| April 10, 2023

What happens when 'Is Missing' becomes more literal?

By Emily Meyers and Cecilia Ward in workflows tagged meyers, ward, transcription

As Death by Numbers has evolved and developed, there have been some slight changes to our workflow, which caused us to reconsider how to work through and present our data. One of those shifts came about because we set up our workflows using early 18th century bills as a model, before shifting to work with the bills from the mid and late 17th century.

As a team, we quickly realized that the older bills were falling apart and had more missing information than the bills produced later. This caused some issues in our workflow, however, because previously we were using Datascribe’s ‘is missing’ marker for parishes who did not report any death information from that week. This was because the longer the bills were printed, the less reliable they became, especially by the 1700s. When we started, we felt our original method was a reasonable way to denote possible unreported deaths. However, when looking at bills that were literally missing sections due to degradation, we had to reevaluate how to use that flag. This new use was much simpler: only using ‘is missing’ flags when parishes were literally missing from the bills (usually because they didn’t exist yet), and use a combination of the ‘is missing’ and ‘is illegible’ flags for the parts of the page that are nonexistent and affect the readability of the data.

It became clear that there were two ways to move forward with the project. The first option was to go into each 18th century record we had already transcribed, and remove the ‘is missing’ flag from all parishes with no death reports, which the team promptly rejected as having too high of a time cost with too small of a benefit. The second option was to break up the partially transcribed datasets in Datascribe—creating separate datasets for the old and new transcription methods—and then keep moving forward with the new rules for ‘is missing’ and fix the old records later, programmatically. We opted for option two. Not only did the second option make the transcription team happier, but also it made sense from a project management standpoint. Transcribers could still make headway transcribing new bills while a script to transform the data exports from previously-transcribed bills was still being worked out.

This did affect our workflow a bit between the older and new transcribers. The transcribers on the project from the early days had to adjust to a new workflow with much less button clicking (which they were more than happy about), but it took some time to break the old habits. There was an effort to not click all the buttons, but there was also a visual component of having to double check that we were entering the data in the correct boxes. The way the dataset is organized in Datascribe, there is an entry box for the parish’s reported weekly deaths and that same parish’s report of plague for the week, as seen below. This meant that older transcribers could no longer use the “is missing” flag to keep track of where they were in the list, and needed to find new ways to transcribe the information accurately.
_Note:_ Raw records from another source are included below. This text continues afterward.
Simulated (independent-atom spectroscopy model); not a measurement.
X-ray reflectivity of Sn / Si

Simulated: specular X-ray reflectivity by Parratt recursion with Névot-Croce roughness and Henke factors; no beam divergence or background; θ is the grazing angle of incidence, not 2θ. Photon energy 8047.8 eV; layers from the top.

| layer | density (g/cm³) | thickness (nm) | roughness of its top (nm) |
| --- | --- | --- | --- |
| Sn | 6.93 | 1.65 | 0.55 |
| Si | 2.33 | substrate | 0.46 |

Entering data into Datascribe for this dataset included the parish reported deaths and reported plague as two seperate boxes

Figure 1. Figure text include here.

As a relatively new transcriber on the team, I (Cecilia) still had some issues losing my place in the bills. In the set I was originally trained on—the 18th century Laxton bills—many categories were left empty most of the time, so I could easily see my place by looking for where I last marked “is missing.” This was especially helpful, since the Laxton transcription form does not display the form fields in the same order as the bills do, since that order changed over time. We had to jump across the page multiple times to fill in the numbers for St. Vedast (alias Foster) in the Datascribe field for St. Foster, or skip the St Maudlin entries before they come back up later in the entry form as St Mary Magdalene. This method was also incredibly slow. I was able to get one bill done in about fifteen minutes on a good day, but it sometimes took longer if the bill had some strange illegible numbers.

Soon after I started on Death by Numbers, our Principal Investigator Dr. Jessica Otis left for England and came back with a shiny new (nearly five-hundred year old) Bodleian dataset which had plague deaths, so naturally that became our new priority. The problem was, as previously mentioned, the Bodleian set was physically missing a lot of information due to tearing, staining, and disintegration. At this point, “is missing” did not just represent parishes not getting their counts in on time. This flag, combined with the “is illegible” flag, became a statement on the condition of the document, which we otherwise have no way to display to a future user of the dataset.

Luckily, by swapping to only marking “is missing” for damaged documents, we were better able to use the “quick entry” mode on our Datascribe, which hides the boxes to mark “is missing” or “is illegible.” This allows us to easily tab through the entry boxes instead of manually clicking on each box we wanted to add to, increasing how quickly we could enter data.

For my work, I would specifically use “ctrl-f” to find and mark these sections before starting, and then I would “ctrl-f” the word “buried”, which would highlight all the sections to enter data for burials. Our use of “ctrl-f” or the iOS alternative of “command-f” was particularly helpful when the entry for buried and plague counts seemed to blend together. Due to these new methods, I was able to about double my speed for transcribing bills and it seems to have had a similar impact on the efficiency of my colleagues’ work as well.

While data entry seems like a cut-and-dry activity, there is a lot of subjectivity to how it can be done. Our evolving use of the “is missing” flags is just one example of how this subjectivity can both reflect interesting things about the document, but also improve our transcribers’ work flow so that we can transition to data analysis sooner.